Henry Ford is credited with creating the first rudimentary lean manufacturing process, when he introduced a moving assembly line to his factories in 1913. However, it was the work of Kiichiro Toyoda, Taiichi Ohno and others at Toyota in the 1930s that refined and developed Ford’s original idea to create a true Lean Management and manufacturing system.
Using Ford’s methods as inspiration, they created the Toyota Production System – and sparked a revolution that, over the decades to come, transformed businesses in both Japan and the United States.
Kaizen, as the Japanese called this process of continuous improvement, originated in manufacturing processes. However, it can be equally applied to service businesses. Organizations adopting Lean Management assess every action and activity for potential improvements, no matter how small. Those gains may be minor in isolation but, taken together, add up to significant improvements that drive positive change.
What can Lean Management achieve?
The effect of Lean Management can be both dramatic and profitable. Companies around the world have experienced its advantages and re-shaped their entire internal systems along lean principles.
Perhaps one of the most widely recognized achievements in Lean Management is the rescue and rehabilitation of renowned sports car manufacturer, Porsche in the mid-1990s. When Wendelin Wiedeking was appointed chief executive in 1992, aged just 41, the company was making significant losses and faced a bleak future. His objective was simple – ensuring Porsche’s survival – although achieving it was anything but.
Wiedeking believed that only lean manufacturing could save the company from closure. He approached two of the world’s leading Lean Management consultants, Yoshiki Iwata and Chihiro Nakao, both of whom had worked under Taiichi Ohno at Toyota. After declining his first two approaches, Iwata and Nakao finally agreed to help Wiedeking transform the struggling German car maker.
Wiedeking’s faith and persistence proved justified. Iwata and Nakao made huge changes to processes, procedures and policies across the Porsche factory. One of the most dramatic was to reduce the quantity of parts on site from enough for 28 days’ production, to enough for just 30 minutes’ production.
This change alone lowered overheads on everything from leasing facilities to store parts and components, through to security, as well as increasing Porsche’s cash reserves and cutting lost time, as workers no longer needed to search through an overwhelming array of parts for the specific component they needed.
The headline accomplishments of this lean approach were even more eye-catching: after just one year, a Porsche Carrera could be produced in just two-thirds of its original time.
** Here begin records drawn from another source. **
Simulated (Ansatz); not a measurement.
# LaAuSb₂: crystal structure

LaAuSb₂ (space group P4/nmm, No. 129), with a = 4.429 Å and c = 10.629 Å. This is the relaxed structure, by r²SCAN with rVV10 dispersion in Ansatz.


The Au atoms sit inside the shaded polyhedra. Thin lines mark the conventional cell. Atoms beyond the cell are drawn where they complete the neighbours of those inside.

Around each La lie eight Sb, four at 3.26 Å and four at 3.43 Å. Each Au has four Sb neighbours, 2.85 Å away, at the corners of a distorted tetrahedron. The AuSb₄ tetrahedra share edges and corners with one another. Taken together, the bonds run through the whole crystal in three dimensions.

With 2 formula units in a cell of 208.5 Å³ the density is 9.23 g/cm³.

Even today, 25 years after Wiedeking introduced the Lean Management approach, and eight years after his departure, Porsche’s productivity continues to increase by an average of six percent per annum – largely because of the now total commitment to lean operations.
Powering the Middle East’s potential
From its Japanese roots, Lean Management has spread gradually across western Europe and the United States over the past three decades. Now, forward-thinking businesses across the Middle East and North Africa are looking to Lean Management to help them drive the transformation necessary to continue to thrive into the 21st century.
Businesses are recognizing that, as economies develop and become more open, challenger brands are creating a dynamic, fast-moving environment in which established enterprises will have to seek every possible efficiency to compete.
The potential for Lean Management to help businesses confront these challenges, and to catalyze business and economic development across the Middle East, is reflected in the announcement of a new joint venture between Abdul Latif Jameel and Lean Management consultancy, Four Principles.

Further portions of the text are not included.